Note that the assembly is built with ulp-asm, a project by the same author as ulp-forth. It is slightly different than the Espressif or micropython compilers.

Words built with ASSEMBLY-BOTH should not access the return stack. A return is automatically appended to the subroutine threaded assembly.

Example:

\ token threaded
c" move r0, "
0x10 \ include this number
2 \ we want to compile the 2 items on the stack

\ subroutine threaded
c" move r1, "
0x11 \ include this number
2 \ we want to compile the 2 items on the stack

ASSEMBLY-BOTH MY-EXAMPLE

That will create a word MY-EXAMPLE which will output the token threaded assembly:

move r0, 16
jump next

and the subroutine threaded assembly:

move r1, 17
add r2, r2, 1
jump r2

READ_RTC_REG

READ_RTC_REG ( addr low width "\<spaces\>name" -- )

Skip leading spaces. Parse name delimited by a space. Create an assembly definition for name that reads from RTC address addr, low bit low, width width; the result is placed on the stack.

WRITE_RTC_REG

WRITE_RTC_REG ( addr low width data "\<spaces\>name" -- )
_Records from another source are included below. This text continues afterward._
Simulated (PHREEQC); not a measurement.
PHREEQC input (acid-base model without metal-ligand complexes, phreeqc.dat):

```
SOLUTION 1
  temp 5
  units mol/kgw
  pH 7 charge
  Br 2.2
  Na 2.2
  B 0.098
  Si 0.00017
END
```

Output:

Skip leading spaces. Parse name delimited by a space. Create an assembly definition for name that writes to RTC address addr, low bit low, width width.

2WRITE_RTC_REG

2WRITE_RTC_REG
( addr0 high0 low0 data0
  addr1 high1 low1 data1 "\<spaces\>name" -- )

Skip leading spaces. Parse name delimited by a space. Create an assembly definition for name that writes to RTC address addr0 followed by address addr1.

System words

System words only run on the ULP.

HALT

HALT ( -- )

Halt execution of the ULP. Execution will resume at the instruction immediately following the HALT on both token and subroutine threaded models.

MUTEX.TAKE

MUTEX.TAKE ( -- )

Takes the software mutex. The example project includes esp32 code to use this but a better way to use it needs to be written.

MUTEX.GIVE

MUTEX.GIVE ( -- )

Gives the software mutex. The example project includes esp32 code to use this but a better way to use it needs to be written.

Clock words

Clock words only run on the ULP.

The ULP has access to the RTC_SLOW clock. ulp-forth also has some busy-wait words for delays. Note that the ULP runs on the RTC_FAST clock, which we cannot read.

RTC_CLOCK

RTC_CLOCK ( -- d )

Read the lower 32 bits of the rtc_slow clock.

RTC_CLOCK_DELAY

RTC_CLOCK_DELAY ( d -- )

Delay for d rtc_slow ticks.

BUSY_DELAY

BUSY_DELAY ( n -- )

Delay n times in a tight assembly loop.

DELAY_MS

DELAY_MS ( n -- )

Delay n milliseconds. The accuracy of this is affected by temperature and is device dependent.

GPIO words

The ULP can access certain pins called RTC_GPIO. These are mapped to the GPIO as well. Words are defined to help interface with them.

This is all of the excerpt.